Hayley Jones, entomologist at the RHS, said: “Slugs and snails are our most inquired about problem in terms of pests.
“A lot of people ask, ‘What has been eating this plant?’ and we tell them it’s slugs. Some of them are asking if there’s anything they can do.
“There’s been a noticeable shift as people ask if they can control them in an organic way as they don’t want to kill them.”
Advice from the RHS on controlling slugs now centres on using nematodes and providing seedlings with a protective barrier like a cloche or keeping them inside until established.
Gardeners are no longer told to collect slugs and move them to a patch of waste ground, as a third of the slug species in the UK are non-native and it risks moving them to different areas.
Slug pellets are not recommended as they can cause agonising deaths of hedgehogs and birds who eat the slugs.
But experts also advise only a small number of species feed on flowers or veg and many eat decaying plant matter so are a bonus for growers.
There are 40 species of slug and the main culprits for munching on gardeners’ plants are the small grey field slug and black garden slug. Larger slugs tend not to go after seedlings and instead like eating rotting vegetation and animal dung.
The RHS is currently conducting a study offering slugs a choice between fresh leaves or decaying matter to establish their preferences.
Expert: Learn to love slugs
One of the country’s leading experts on slugs said gardeners should relax and learn to love them.
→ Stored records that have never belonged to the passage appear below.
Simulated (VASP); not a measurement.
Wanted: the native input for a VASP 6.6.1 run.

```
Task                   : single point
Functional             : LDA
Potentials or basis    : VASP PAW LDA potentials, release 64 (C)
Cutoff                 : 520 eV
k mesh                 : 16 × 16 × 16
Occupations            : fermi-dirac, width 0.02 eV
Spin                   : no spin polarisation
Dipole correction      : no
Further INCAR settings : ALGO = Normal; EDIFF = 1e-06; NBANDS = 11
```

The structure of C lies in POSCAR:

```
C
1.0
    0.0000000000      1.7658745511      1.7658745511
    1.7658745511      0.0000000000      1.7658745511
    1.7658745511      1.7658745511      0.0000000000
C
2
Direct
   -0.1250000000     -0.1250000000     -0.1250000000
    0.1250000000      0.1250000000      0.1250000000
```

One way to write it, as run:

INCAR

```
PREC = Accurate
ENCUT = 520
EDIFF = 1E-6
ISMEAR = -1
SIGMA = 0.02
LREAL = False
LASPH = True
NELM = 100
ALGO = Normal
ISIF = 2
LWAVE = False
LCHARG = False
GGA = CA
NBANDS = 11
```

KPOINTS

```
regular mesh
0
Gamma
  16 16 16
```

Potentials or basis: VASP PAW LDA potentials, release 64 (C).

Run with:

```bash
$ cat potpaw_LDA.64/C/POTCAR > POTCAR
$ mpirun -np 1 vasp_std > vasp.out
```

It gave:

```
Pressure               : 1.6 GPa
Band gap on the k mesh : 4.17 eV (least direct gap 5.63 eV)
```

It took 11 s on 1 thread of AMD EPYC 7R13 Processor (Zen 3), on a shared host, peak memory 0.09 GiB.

Ian Bedford, a retired research entomologist, advised gardeners to encourage ground beetles and centipedes by using bark as mulch, as they are predators of slugs.
Slugs only tend to come out to feed at night so going out to collect them up in the late evening can also be effective.
He said: “There’s only a very small percentage of the slugs we find in Britain that are the plant pests. Slugs can be so good for the garden – they’re like the refuse collectors or recyclers. Gardens would be a terrible mess if slugs weren’t there.”